Analysis Research Group
At the University of Houston
At the University of Houston
Research Areas
Functional Analysis is a broad area of modern mathematics that has grown out of, and maintains connections with, multiple diverse topics in science, engineering, and technology. Our group pursues several lines of investigation, including basic research in pure mathematics to improve general understanding of the subject, as well as development of mathematical results that lay the groundwork for applications. A common theme among our group members' work is the study of operators on Hilbert spaces, which may be thought of as infinite-dimensional generalizations of Euclidean space.
Many important collections of operators have algebraic structure that can be exploited to study all the operators simultaneously. Among other benefits, this algebraic viewpoint allows for the spectral theory of a single operator to be extended to a collection, and it provides a way to generalize the study of continuous or measurable functions to noncommutative algebras, facilitating the "noncommutative topology and integration theory".

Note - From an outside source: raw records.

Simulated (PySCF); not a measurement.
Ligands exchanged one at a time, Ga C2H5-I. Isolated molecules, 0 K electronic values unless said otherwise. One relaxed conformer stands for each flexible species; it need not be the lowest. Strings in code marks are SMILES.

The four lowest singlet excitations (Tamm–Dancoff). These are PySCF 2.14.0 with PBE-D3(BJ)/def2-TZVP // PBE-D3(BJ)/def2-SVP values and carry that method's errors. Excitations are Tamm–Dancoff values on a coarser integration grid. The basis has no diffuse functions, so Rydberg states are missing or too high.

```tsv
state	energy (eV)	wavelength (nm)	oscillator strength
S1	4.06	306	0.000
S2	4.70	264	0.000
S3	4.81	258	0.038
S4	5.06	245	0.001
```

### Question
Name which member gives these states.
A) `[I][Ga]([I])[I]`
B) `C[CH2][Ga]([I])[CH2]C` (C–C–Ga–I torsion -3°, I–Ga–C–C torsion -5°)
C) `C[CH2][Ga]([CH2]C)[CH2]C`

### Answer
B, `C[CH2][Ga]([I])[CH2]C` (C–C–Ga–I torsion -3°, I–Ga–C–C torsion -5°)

While classical information is stored in bits of 0 or 1, quantum information is stored in "qubits" operating under two key principles of quantum physics: superposition (meaning each qubit simultaneously represents a 0 and 1 with different probabilities for each), and entanglement (meaning one qubit's state affects the state of another). Using these principles, qubits can process information in ways that are difficult or impossible with classical methods.
Free probability is a mathematical theory that studies non-commutative random variables. The "freeness" or free independence property is the analogue of the classical notion of independence, and it is connected with free products. This theory was initiated by Dan Voiculescu around 1986 in order to attack the free group factors isomorphism problem, an important unsolved problem in the theory of operator algebras. Later connections to random matrix theory, combinatorics, representations of symmetric groups, large deviations, quantum information theory and other theories were established. Free probability is currently undergoing active research.
This is a branch of mathematics concerned with investigating the connections between a function and its representation in frequency. The frequency representation is found by using the Fourier transform for functions on unbounded domains such as the full real line or by Fourier series for functions on bounded domains, especially periodic functions on finite intervals. Generalizing these transforms to other domains is generally called Fourier analysis, although the term is sometimes used interchangeably with harmonic analysis. Harmonic analysis has become a vast subject with applications in areas as diverse as number theory, representation theory, signal processing, quantum mechanics, tidal analysis, spectral analysis, and neuroscience.